NEW YORK -- Their missions dovetailed before they shared the same day. The Diversity Business Summit corresponded with Jackie Robinson Day for the first time on Tuesday, providing both a celebration of diversity in baseball and a promise that it will continue for generations to come.
A thousand hopeful job-seekers and entrepreneurs came to the Manhattan Center on Tuesday to meet some of the game's biggest decision-makers and to see how baseball could fit into their future. And everywhere they went, Robinson's memory was celebrated in ways both simple and profound.
Sharon Robinson, daughter of the sports and civil rights icon, has long been connected to the game through the Jackie Robinson Foundation and her many educational pursuits. Robinson, who works as an educational consultant for Major League Baseball, said on Tuesday that she was touched to have the Summit on Jackie Robinson Day, and she reserved high praise for the executives that made it happen.
"Wendy Lewis has been talking about trying to see if we can work this out, and I'm so happy we did; it gives it an added dimension," Robinson said of Lewis, MLB's senior vice president of diversity and strategic alliances. "You can't just go by the past. You have to think, 'How is this impacting today? How is it continuing to make a difference in people's lives? To have a job fair, to have business meetings with all of Major League Baseball in one place and to have it on Jackie Robinson Day is just beautiful."
Lewis concieved of the Diversity Business Summit years ago, and she presided over the third annual edition of the conference on Tuesday. The event sold out for the first time, and the conference attendees were invited for a gala event at Yankee Stadium and a free screening of the 2013 feature film "42."
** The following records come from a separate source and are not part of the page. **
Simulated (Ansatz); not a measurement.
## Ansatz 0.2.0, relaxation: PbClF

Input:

But it was the basic concept of the Summit that underlined how far the game has come. Baseball has convened an active task force to deal with the dearth of African-Americans on the field, and with the success of the Diversity Business Summit, a similar effort is happening on the supply side.
The Reverend Jesse Jackson, a former presidential candidate and a close friend of Jackie Robinson, attended the inaugural Summit two years ago in Chicago. Jackson was back at the event on Tuesday, and he was enthusiastic about the way the game has embraced its role in society.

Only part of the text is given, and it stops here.